Now it's entirely possible from his eyes it was like arguing with an ignorant moron; he who doesn't know won't be able to tell the difference between what he thinks he knows and what is fact. I've had that same arguement against such people. But the thing is I never claimed I knew the vast inner workings of film. I knew a handful of terms, could pick out shots and techniques, but I didn't act like I knew everything there was about cinema or its construction. I knew between what I enjoyed, what I didn't, what made up the parts of each, and could articuately make my position either for or against.

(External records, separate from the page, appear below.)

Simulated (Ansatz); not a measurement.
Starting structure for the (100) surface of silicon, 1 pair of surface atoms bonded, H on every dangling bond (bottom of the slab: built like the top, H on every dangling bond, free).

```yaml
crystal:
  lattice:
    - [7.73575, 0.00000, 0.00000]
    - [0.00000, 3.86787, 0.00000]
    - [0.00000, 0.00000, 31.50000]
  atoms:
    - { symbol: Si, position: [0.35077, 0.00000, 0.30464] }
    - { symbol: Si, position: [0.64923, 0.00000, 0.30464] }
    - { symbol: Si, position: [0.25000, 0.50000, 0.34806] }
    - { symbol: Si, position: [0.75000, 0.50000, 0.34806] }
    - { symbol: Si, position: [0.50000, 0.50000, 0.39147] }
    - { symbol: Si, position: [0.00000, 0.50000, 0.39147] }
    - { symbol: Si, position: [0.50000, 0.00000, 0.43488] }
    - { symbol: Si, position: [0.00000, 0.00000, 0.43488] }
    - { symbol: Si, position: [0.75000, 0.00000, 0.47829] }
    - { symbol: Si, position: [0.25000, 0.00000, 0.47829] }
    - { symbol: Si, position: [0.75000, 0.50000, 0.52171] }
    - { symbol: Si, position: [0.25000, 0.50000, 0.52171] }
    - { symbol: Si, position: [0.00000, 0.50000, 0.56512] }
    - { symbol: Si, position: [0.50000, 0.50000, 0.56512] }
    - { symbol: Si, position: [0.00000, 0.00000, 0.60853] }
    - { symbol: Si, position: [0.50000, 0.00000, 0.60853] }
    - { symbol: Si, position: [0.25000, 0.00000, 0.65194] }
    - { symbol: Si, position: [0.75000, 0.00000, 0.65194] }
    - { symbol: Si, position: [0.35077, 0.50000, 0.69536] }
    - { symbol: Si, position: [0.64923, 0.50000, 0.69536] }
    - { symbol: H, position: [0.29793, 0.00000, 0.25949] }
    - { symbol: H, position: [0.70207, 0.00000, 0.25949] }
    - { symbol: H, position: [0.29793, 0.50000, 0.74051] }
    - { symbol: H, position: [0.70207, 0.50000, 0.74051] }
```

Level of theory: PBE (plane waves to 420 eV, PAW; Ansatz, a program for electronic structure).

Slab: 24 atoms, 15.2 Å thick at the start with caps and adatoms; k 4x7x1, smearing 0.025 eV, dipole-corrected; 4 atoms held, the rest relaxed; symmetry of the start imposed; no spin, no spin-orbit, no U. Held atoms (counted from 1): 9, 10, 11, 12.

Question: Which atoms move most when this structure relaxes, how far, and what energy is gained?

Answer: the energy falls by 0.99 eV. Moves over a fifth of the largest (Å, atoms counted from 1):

I'm hoping to start putting stuff onto the blog sometime soon. I'm still working on all the other stuff I have around me, multiple short stories as well as the bigger projects, but find it good to burn off different energy with the review stuff. I could do the same thing here, but I like having a place that's devoted to just the review and critiques. This I have for my general story idea springboard and whatever emotional headspace I find myself in.

We'll see what happens with it all. Another reviewer lost in the sea of people who like to talk about things they don't like. Woot.
ravenswept: (Default)
While not old, persay, I did this a while back and feel I should extend it's life beyond the history section of my Hotmail account. This is the evening after first watching the movie, so previews are included.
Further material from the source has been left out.